Courts Strike Down New York and Georgia Net Censorship Law: Revenge of the Dormant Commerce Clause
 

Declan McCullagh*

Two Federal courts ruled on June of 1997 in separate decisions that state laws in New York and Georgia restricting speech on the Internet are unconstitutional.

In a 62-page ruling, Judge Loretta Preska of Manhattan's Federal district court struck down a New York state Net-censorship law that restricted online material that might be "harmful to minors," saying that a single state could not constitutionally pass laws that bind the entire Internet.

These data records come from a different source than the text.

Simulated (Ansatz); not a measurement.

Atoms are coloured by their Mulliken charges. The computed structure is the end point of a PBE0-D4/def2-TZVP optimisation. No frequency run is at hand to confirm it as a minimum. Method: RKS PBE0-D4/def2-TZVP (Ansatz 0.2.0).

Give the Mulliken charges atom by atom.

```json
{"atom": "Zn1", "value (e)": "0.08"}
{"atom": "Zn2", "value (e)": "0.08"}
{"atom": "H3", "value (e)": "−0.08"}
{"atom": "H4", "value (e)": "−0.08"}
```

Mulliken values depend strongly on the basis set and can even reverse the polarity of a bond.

"The Internet may well be the premiere technological innovation of the present age," Preska said. "Judges and legislators faced with adapting existing legal standards to the novel environment of cyberspace struggle with terms and concepts that the average American five-year old tosses about with breezy familiarity."

In Georgia, Judge Marvin Shoob ruled that a state law forbidding anonymity online is unconstitutional since it violates free speech and free association rights. The law is so broadly written, the judge indicated, that even America Online screen names could be considered illegal.

This represents a stunning victory for the American Civil Liberties Union (http://www.aclu.org/), which filed both lawsuits. Judge Shoob "understood clearly the very strong need for our plaintiffs to communicate anonymously," the ACLU's Ann Beeson says. Both judges issued preliminary injunctions barring the state attorneys general from enforcing the laws.

But the rulings differ in important ways. Manhattan's Judge Preska did not answer whether the New York law violated the First Amendment, saying she was going to wait for the U.S. Supreme Court to rule on the Communications Decency Act. She said, however, that she did not need to answer that question to strike down the law since it violated the U.S. Constitution's ban on states' attempts to regulate commerce outside their borders, known to lawyers as the "dormant commerce clause."

This is an vital point: The court ruled that no state, no matter how hard the legislators try, generally can regulate "indecent" or "harmful to minors" material online. "I cannot stretch enough the importance of this conclusion," Beeson says. These rulings mean that the ACLU's attempts to strike down other state Net-censorship laws-and around two dozen states have passed or are considering such measures-will be a virtual slam dunk.

Georgia's Judge Shoob, in a shorter 21-page opinion, ruled that the law-which the Democrat-controlled legislature passed in haste last year to muzzle a dissident Republican representative-violated the First Amendment.

This echoes a recent Supreme Court case, McIntyre v. Ohio, in which the justices ruled that the right to anonymity extends beyond political speech; that requiring someone to add their name to a leaflet is unconstitutional; that writing can be more effective if the speaker's identity is unknown.